Portrait of a "real life" __metaclass__

Mark Shroyer usenet-mail at markshroyer.com
Sun Nov 11 08:21:22 EST 2007


On 2007-11-11, Jonathan Gardner <jgardner.jonathangardner.net at gmail.com> wrote:
>> There isn't much difference between
>>
>>   match_calendar_month(2007, 11, message)
>>
>> and
>>
>>   m = CalendarMonthMatcher(2007, 11)
>>   m.match(message)
>
> Yes, there isn't a world of difference between the two. But there
> is a world of difference between those and:
>
>    match(message, before=date(2007, 12, 1), after=date(2007, 11, 1))
>
> And you can add parameters as needed. In the end, you may have a
> lot of parameters, but only one match function and only one
> interface.

No, that would be an absolutely, positively bad decision.  Heck,
suppose I wanted to match messages from "@ufl.edu" that are at least
seven days old, OR all other messages from the previous month or
earlier -- but only if we're at least four days into the current
month.  (This isn't a fanciful invention for the sake of argument,
it's an actual rule I'm using right now.)  Then, at best, we'd have
something like:

    (match(message, domain="ufl.edu")
      and
    match(message, before=date(2007, 11, 4))
  or (match(message, before=date(2007, 11, 1)), \
        butMatchThePreviousMonthInsteadIfDaysIntoCurrentMonthIsLessThan=4))

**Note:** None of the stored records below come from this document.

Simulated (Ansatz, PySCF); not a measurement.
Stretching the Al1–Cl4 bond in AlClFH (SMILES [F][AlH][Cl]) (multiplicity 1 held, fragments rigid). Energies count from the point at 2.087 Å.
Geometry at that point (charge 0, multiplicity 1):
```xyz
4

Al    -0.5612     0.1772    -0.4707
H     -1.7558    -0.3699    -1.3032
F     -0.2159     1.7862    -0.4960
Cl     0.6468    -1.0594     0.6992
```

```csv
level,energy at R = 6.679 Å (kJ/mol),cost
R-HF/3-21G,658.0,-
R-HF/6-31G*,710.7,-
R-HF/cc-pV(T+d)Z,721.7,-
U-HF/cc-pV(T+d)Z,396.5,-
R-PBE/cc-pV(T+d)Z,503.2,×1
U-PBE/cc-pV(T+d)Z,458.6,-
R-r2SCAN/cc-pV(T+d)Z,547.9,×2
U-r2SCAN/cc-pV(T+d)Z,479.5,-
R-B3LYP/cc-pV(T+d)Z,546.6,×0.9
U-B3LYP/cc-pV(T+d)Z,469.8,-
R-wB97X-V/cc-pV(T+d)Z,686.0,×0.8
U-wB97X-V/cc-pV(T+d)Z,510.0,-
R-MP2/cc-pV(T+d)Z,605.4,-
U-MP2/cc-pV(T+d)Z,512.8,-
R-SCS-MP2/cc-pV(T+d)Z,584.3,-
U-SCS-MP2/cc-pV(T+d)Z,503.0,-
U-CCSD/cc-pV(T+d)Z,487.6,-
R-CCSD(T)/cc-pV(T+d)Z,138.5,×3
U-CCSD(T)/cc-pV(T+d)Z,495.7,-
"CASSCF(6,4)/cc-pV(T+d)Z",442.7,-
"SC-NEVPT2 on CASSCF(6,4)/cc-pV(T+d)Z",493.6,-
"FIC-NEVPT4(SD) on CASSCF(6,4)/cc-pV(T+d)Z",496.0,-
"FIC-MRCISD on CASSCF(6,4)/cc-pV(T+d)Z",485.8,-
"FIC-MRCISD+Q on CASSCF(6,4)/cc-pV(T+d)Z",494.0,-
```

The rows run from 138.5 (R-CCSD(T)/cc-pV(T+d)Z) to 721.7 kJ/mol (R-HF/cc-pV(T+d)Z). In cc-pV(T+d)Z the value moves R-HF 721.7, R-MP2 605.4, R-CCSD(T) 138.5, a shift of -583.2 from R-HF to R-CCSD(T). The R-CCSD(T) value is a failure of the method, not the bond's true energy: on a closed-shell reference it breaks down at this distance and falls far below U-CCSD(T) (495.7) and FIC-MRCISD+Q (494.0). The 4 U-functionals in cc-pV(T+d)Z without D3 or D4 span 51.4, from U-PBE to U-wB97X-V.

Or you could go the other way and try to solve it by adding even
more arguments to the function, but then you're even worse off for
complexity.  Either way, you're left without an abstract way to say
"this month" or "previous week" without implementing the logic to do
so separately from the data.  In my experience, that kind of design
ends up making things a lot more complicated than they need to be,
once the application is put to use and once you (or worse, somebody
else) starts wanting to extend it.

Compare that to the actual implementation of this rule in my
program:

  rule= Or( 
          And( 
            SenderPattern(re.compile("@ufl\.edu")),
            DaysOld(7)
          ),
          CalendarMonthOld(match_delay_days=4)
        )
  rule.match(message)

(The current implementation of CalendarMonthOld takes the current
month if not otherwise specified.)

> Or it could be that you are confusing two things with each other.
>
> [...]
>
> How do you avoid complexity? You take a step back, identify patterns,
> or pull different things apart from each other (like rows and
> columns), and try to find the most basic principles to guide the
> entire system.

If I could just break everything down into date ranges, I would.
But that doesn't give me the kind of behavior I want.

> The very fact that you are talking about months (and thus days and
> weeks and years and centuries, etc...) and not generic dates means you
> have some more simplifying to do in your design elsewhere as well.

No, it truly does not.  Sometimes I want to match a message that is
N days old; sometimes I want to match a message from the previous
*calendar month* or earlier, which can not be readily specified as a
number of days; the same goes for calendar year, calendar week, etc.
Some small amount of calculation has to be performed to convert a
given number of calendar weeks into a datetime range.  And in order
for the user -- that is, primarily, me, but hopefully others too
once I get around to polishing up this thing -- to be able to
generically say, "match all the messages from the last quarter",
bundling such behavior with the data it operates on makes the system
easier to implement and *much* easier to extend.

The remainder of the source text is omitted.